Ornamental Grasses That Gardening Enthusiasts Would Love to Know About

Gardening Ornamental Grasses
Though very commonly found in the wild, certain beautiful grasses have entered our lawns and gardens. Read on to know about the various types, and a few tips that one should keep in mind while choosing ornamental grass for the garden.
Gardenerdy Staff
Last Updated: Jul 28, 2017
The popularity of ornamental grass has soared over the last decade, as it is an inexpensive and low maintenance plant. Such plants add to the beauty of the garden as additional highlights for flowering plants and shrubs. They increase the aesthetics of the garden when planted in perennial beds, borders, and waterside gardens. And there is a wide variety of texture and size to choose from; fluffy, slender, broad-leafed, or bushy. Select one that suits your garden the best.
Types of Ornamental Grasses
Feather Reed Grass
This grass has more of a reedy texture than being feathery. It bears clumps of slender dark green leaves, that have a large number of stiff flower stalks that may grow 5 to 6 feet in height. This plant can grow in full sun or under shade as well. It is not fussy about the soil conditions too. However, its foliage grows in early spring or late winter when the weather is cooler. It bears flowers that bloom in the summer.
Northern Sea Oats
These grasses grow in clumps that are 3 to 4 feet in height, are well-suited for average soil conditions, and grow well in partly shady and partly sunny conditions. They bear short and broad leaves that grow at the base whereas clusters of flat seed heads are borne near the top of the grass stalks. The leaves and seeds, that are otherwise green in color, turn brown during fall and beige during winter.
Ravenna Grass
This is a giant grass plant that requires plenty of space to grow. It requires full sun and grows well in average-to-dry soil. These are sturdy plants with broad arching leaves that grow up to a height of 6 feet. They have stiff stalks that grow up to 10 to 12 feet tall that bear stuffy seed heads. The Ravenna grass wears a rich green color through the summer. However, it turns completely tan during the winter months. They stand tall through winter winds and even in snow, and hence are preferred for winter gardens.

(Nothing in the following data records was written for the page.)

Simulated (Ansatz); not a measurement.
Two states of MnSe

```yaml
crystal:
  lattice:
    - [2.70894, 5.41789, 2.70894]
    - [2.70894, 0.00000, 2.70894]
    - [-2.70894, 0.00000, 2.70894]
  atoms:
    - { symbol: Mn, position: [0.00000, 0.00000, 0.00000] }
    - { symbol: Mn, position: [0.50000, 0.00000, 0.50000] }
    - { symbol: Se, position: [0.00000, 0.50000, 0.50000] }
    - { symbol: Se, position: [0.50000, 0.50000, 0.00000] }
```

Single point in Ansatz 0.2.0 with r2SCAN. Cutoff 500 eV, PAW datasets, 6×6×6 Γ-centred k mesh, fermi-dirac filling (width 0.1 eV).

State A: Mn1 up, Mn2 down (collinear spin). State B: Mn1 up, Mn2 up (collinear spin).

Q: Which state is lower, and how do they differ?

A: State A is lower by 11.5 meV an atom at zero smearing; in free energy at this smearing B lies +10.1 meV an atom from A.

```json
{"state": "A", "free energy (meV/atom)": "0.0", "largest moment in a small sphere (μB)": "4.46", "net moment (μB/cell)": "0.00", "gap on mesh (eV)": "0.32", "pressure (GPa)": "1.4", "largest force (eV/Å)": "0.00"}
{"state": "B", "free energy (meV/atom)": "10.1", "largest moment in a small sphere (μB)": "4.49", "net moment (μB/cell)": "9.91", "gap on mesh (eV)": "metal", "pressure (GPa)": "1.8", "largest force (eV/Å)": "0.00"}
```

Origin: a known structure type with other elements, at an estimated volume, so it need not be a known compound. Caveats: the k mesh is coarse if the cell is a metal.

Miscanthus grows up to a height of 4 to 5 feet, and has a spread of 2 to 3 feet when mature. It grows well in well-drained soil and under full sun, although it can also grow in clayey soil as well. The most important consideration while growing this versatile grass is moisture. It is popular for its orange-red fall color. It bears medium green color blades with a reddish tinge that starts changing into a more reddish hue as the summer approaches. By fall, it adorns its orange-red color that gives its common name―'flame grass'. With its burgundy foliage and creamy-white seed plumes that grow well through winter months, they add a striking feature to a garden during the cold season.
Japanese Forest Grass
Also known as the Hakone grass, Japanese forest grass is a hardy ornamental grass for USDA zones 5 to 9. Although it is a spreading variety, it grows slowly and is more restricted in the area that it may spread out to. It grows to about 16 to 24 inches, with a spread of 18 to 24 inches. It has striking variegated golden leaves that tend to droop to one side. It grows well in shaded regions during the summer months, and under bright sunlight during the winter months. It requires moist, fertile, and humus-rich soil.
All Gold Grass
All gold grass is a dwarf variety of Japanese forest grass. It bears bamboo-like leaves that are bright gold in color under full sun, and yellowish green in shade. In the cooler days of autumn, the grass bears a striking reddish color inflorescence. When fully mature, it attains a height of 9 to 14 inches with a spread of 18 to 20 inches. It is a grass that grows at moderate rate. It is most suited to moist, well-drained, and fertile soil. Its golden foliage, that has a metal-like shiny quality, makes it stand out in the garden.
A Few Considerations
For easy maintenance, choose clump growing ornamental grasses than those of the spreading varieties. Avoid running or spreading grasses, like ribbon grass, unless you want to use the ornamental grass as ground cover.
Ornamental grasses do not require too much care. Once you have planted them in your garden you may be required to water them for a couple of months till they get established. They do not require fertilizers or pesticides to be added, although some might do good in humus-rich soil. However, it is always good to plant them with proper spacing in order to enable their distinctive forms to stand out.
Gardening ornamental grasses can increase the beauty of your garden manifold. Many wild grasses, like St. Augustine and Buffalo Grass, have made their way into gardens as ornamental grasses. With a wide variety to choose from, and also due to the fact that they require very little care, ornamental plants are becoming an asset for garden lovers.